After using FullSimplify in Mathematica, I got the left hand side of the following equation: $$(a-1)(z-1)\ _2F_1(1,1,1-a,\frac{1}{z})+a\ _2F_1(1,1,2-a,\frac{1}{z})-az+z=0$$
I series expanded it and it seems to be equal to zero.But I cannot find any transformation equations of the Hypergeometric functions to prove it. Could any one point out which equation of the hypergeometric functions I can use to prove this?

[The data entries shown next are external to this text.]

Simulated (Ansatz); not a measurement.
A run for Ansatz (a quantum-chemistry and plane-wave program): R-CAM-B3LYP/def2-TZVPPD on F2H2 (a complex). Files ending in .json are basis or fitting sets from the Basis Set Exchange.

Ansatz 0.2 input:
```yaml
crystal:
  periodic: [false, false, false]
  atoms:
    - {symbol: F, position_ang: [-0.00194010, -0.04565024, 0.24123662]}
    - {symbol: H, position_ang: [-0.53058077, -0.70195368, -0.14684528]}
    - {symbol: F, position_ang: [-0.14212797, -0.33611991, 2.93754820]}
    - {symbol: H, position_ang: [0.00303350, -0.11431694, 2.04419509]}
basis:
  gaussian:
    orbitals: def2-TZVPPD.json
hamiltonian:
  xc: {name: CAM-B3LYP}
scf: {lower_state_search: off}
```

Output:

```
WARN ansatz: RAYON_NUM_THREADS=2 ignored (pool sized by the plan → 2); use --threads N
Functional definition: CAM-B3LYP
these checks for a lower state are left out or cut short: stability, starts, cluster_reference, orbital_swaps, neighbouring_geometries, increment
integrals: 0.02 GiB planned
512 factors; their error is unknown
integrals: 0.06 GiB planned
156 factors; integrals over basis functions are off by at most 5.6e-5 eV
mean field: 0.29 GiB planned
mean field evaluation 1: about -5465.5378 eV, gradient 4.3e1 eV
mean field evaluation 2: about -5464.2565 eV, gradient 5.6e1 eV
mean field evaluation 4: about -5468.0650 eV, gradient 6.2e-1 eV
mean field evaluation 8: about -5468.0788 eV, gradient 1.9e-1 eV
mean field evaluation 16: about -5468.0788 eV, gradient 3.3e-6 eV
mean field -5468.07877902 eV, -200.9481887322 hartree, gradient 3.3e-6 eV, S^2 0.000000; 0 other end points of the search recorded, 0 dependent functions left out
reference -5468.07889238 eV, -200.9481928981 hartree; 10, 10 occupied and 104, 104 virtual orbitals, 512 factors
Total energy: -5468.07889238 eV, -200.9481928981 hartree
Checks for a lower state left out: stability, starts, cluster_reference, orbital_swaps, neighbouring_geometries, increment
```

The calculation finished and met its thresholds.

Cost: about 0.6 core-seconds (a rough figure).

Your relation follows from Gauss' relations for contiguous functions. In particular, I am referring to 15.2.21 in Abramovitz and Stegun. The relation reads $$[ a-1 -(c-b-1)z ]{}_2F_1(a,b;c;z) +(c-a) {}_2F_1(a-1,b;c;z) -(c-1)(1-z){}_2F_1(a,b;c-1;z)=0 . $$
Using $a=1$, $b=1$, $c=2-\alpha$, $z=1/\zeta$ yields the relation $$ \alpha\, {}_2F_1(1,1;2-\alpha;1/\zeta) + (\alpha-1)(\zeta-1) {}_2F_1(1,1;1-\alpha;1/\zeta) = (1-\alpha) \zeta \,{}_2F_1(0,1;2-\alpha;1/\zeta) \tag{1}.$$
From the series definition of ${}_2F_1$, you obtain immediately that ${}_2F_1(0,b;c;z)=1$. Such that (1) yields your expression.